Quibbl Sports takes a look at the week’s playoff sure things, long shots, and who-knows-whats.
By Gavin Byrnes
Tennessee Titans (9-7) at Kansas City Chiefs (10-6)
If your NFL interest wavered between early October and the playoff race (perhaps you’re more of a baseball fan, or a Browns fan), you could be forgiven for thinking the Kansas City Chiefs are the best team in the league. They went 5-0 to start the season, blowing the doors off opponents behind Kareem Hunt, Tyreek Hill, and Travis Kelce, then rounded into form defensively (better late than never) to go undefeated in their last four. Of course, there were some games in the middle of the season too, and there Kansas City faltered; Hunt hit something of a rookie wall for a while, Alex Smith’s remarkable downfield efficiency regressed to the mean, and the Chiefs went 1-6, including particularly embarrassing losses to the awful Giants and Jets.
Kansas City is the playoff team with the second-worst balance after New England, finishing 4th in Offensive DVOA and 30th (ahead of only New England and Tampa Bay) on defense. A season of extreme highs and lows has ostensibly made the Chiefs a middle-of-the-road playoff team, their 10-win Pythagorean record equal to their 10-win actual record. Still, I’m suspicious of their late-season return to form for two reasons: their inconsistency (21st in Football Outsider’s Variance measure) and their weak strength of schedule (27th out of 32), especially late. FO’s weighted DVOA that privileges late performance over early performance suggests that they are roughly an average team.

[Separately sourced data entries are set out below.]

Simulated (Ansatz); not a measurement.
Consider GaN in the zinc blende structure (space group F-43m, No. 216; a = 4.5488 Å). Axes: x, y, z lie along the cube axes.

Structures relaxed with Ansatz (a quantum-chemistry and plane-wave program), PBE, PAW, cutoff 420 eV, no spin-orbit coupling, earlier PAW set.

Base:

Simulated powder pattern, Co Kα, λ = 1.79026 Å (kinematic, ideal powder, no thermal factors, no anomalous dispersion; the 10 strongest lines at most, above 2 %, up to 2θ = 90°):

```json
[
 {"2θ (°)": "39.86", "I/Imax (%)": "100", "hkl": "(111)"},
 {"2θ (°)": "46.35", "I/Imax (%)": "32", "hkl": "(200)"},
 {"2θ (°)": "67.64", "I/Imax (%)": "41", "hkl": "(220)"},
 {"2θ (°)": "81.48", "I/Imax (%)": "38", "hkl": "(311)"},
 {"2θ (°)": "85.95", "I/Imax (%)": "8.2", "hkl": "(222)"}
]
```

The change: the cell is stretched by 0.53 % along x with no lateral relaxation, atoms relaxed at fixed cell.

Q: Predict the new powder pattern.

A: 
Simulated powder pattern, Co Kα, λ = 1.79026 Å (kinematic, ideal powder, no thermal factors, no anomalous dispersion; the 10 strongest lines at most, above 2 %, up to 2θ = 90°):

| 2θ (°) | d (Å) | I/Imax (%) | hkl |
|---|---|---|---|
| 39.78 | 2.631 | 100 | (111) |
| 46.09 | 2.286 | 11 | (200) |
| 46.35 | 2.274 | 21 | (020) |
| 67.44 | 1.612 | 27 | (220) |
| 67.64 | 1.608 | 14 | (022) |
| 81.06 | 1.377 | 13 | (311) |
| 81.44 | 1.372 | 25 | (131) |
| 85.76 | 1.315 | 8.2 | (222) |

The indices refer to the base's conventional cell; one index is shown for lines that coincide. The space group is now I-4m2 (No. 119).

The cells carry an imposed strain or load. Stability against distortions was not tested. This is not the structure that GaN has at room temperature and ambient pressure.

Fortunately for the Chiefs, the Tennessee Titans are, if anything, a below average team, with a negative point differential and a 9-7 record against a schedule even weaker than Kansas City’s. Their defense is average, their quarterback (Marcus Mariota) has thrown only 13 touchdowns to 15 interceptions, and starting running back DeMarco Murray has a torn MCL and will miss the wild card game. Ultimately, it’s pretty difficult to evaluate Tennessee’s potential as a playoff team, with only 4 regular season games against playoff teams and both wins coming against the Jaguars. (Perhaps that says more about the Jaguars, though.) If the Chiefs play as well as they can play, they should win this game easily. But that’s far from guaranteed.
Atlanta Falcons (10-6) at Los Angeles Rams (11-5)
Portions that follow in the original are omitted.